So at this stage you would be forgiven for thinking the movie was going to be far more conventional than the feature length bloodbath that is Transformers:  The Movie.  That is until the film takes a strange and somewhat Lovecraftian turn.  As the battle rages it is joined by weird organic creatures that reveal a secret world hidden in the snow-capped mountains.  Cobra-La, a place of bizarre monsters and technology, is an ancient civilisation planning to destroy humankind and reclaim the world as theirs.  It is a place where insect-like beings, reptilian monsters and fish-like creatures form both the populace and the technology.  Weird bug-like drones travel around in living piscine flying ships, prisoners are interrogated while trapped in giant clams and there is even a giant vagina dentata used to travel in and out of the city. 

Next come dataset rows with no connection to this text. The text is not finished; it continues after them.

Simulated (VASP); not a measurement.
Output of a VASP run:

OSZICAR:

It also introduces three new key characters; the mysterious assassin and her squiddy weapons called Pythona, the awesome and iconic winged strongman Nemesis Enforcer and the bio-tech nightmare that is the ruler of Cobra-La, with the wonderfully grotesque name Golobulus.


More than this it is revealed that Cobra Commander was once a scientist of Cobra-La and was placed into the human world to create Cobra.  Cobra, it seems, isn’t really a terrorist organisation but actually a force designed to prepare the world for the return of this hideous and ancient world and their transformative spores with which they intend to turn humans into snakes.

So not especially traditional after all. 

The film isn’t quite as ruthless with its characters as Transformers:  The Movie, though there is a little blood spilt and Cobra-Commander, continuing the Lovecraftian themes, is slowly transformed into a hideous snake creature.  Additionally a lot of the classic heroes are imprisoned for most of the film and newer characters introduced to rescue them.


Understandably fans where a little perturbed by not only the change in genre from high-tech action to sci-fi horror-fantasy, but to the revising of the whole nature of Cobra.  Yet as a child who only played with the toys, and was therefore not as invested in the canon as many, I found the changes really rather exciting.  As an adult watching it back the whole thing seems so ballsy I can’t help but have some degree of admiration for it. 

G.I. Joe:  The Movie is only slightly better animated than most Saturday morning cartoons of the time, yet it features a fairly interesting list of voice talent from the familiar vocal talents of seasoned artists like Peter Cullen and Chris Latta, to actors such as Don Johnson and Burgess Meredith.  But more than that it is a weird example of a gamble that kind of pays off.  Toy soldiers mixed with H.P. Lovecraft and served up for kids?  Count me in.